Local March 28, 2017 | 1:02 pm

Medina fears no ‘greens’ but grassroots noose tightens

Santo Domingo.- While the government has yet to respond to the demands by the “End of Impunity” marches two months after the first mass protest, the grassroots “Green Movement” continues to grow, as evidenced by Sunday’s rally in Santiago, Dominican Republic’s second largest city.

Opposition politicians including Guillermo Moreno and Max Puig have president Danilo Medina directly in their crosshairs.

They agree that Odebrecht’s corruption scandal has affected Medina to the point that he might not conclude his term in office, which ends in August 2020.

Moreno warned that the scandal merits a criminal investigation, impeachment or Medina’s resignation. “The president will not end his presidential term and it is not a question of extremism. I’m not saying that we have to take out the president, rather that there is a deteriorating situation and it will continue to worsen.”

“The president can from one moment to another, as did president Juan Manuel Santos (Colombia), do a mea culpa; Now I see it unlikely. But if he doesn’t do that, the crisis will continue to widen,” said Puig.

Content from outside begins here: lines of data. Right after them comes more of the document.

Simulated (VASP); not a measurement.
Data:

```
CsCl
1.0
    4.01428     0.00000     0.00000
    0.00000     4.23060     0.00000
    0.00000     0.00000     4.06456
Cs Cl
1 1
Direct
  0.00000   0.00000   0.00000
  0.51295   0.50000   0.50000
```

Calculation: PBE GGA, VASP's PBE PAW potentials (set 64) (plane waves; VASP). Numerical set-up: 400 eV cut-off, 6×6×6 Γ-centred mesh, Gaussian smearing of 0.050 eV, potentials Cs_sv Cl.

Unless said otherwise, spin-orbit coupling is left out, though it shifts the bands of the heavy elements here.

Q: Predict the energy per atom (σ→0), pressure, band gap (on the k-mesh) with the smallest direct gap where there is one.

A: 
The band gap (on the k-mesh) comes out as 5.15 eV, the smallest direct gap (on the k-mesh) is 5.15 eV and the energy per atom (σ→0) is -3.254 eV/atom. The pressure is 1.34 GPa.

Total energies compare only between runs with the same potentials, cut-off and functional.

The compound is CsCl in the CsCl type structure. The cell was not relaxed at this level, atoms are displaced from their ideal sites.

Moreno, in an article in Diario Libre on Monday, said the citizens feel a 1,000 times deceived and mocked and that’s why he demands Medina’s resignation. “Asking for the resignation of Danilo Medina, doesn’t mean that he will do so, unless the public mobilization gives way to a situation of in-governance and a deep political crisis.”

Moreno said the citizens must generate a political crisis “because the crisis we are facing today is due to the evident impossibility of being able to provide a satisfactory solution to the serious acts of corruption.”

Faced with this situation, Medina last week said he doesn’t fear “the greens” and in his speech of February 27, said he’s the first to identify with the country’s end to impunity.

He however, hasn’t managed to halt the movement or reduce the attacks against him, and on the contrary the wave of opposition rises.

The Justice Ministry meanwhile, flaunts only on the interrogations of officials, former officials, legislators and past lawmakers linked to the Odebrecht scandal.

A new plea bargaining agreement is still pending with the construction company because the first one was struck down by Instruction judge Jose Alejandro Vargas.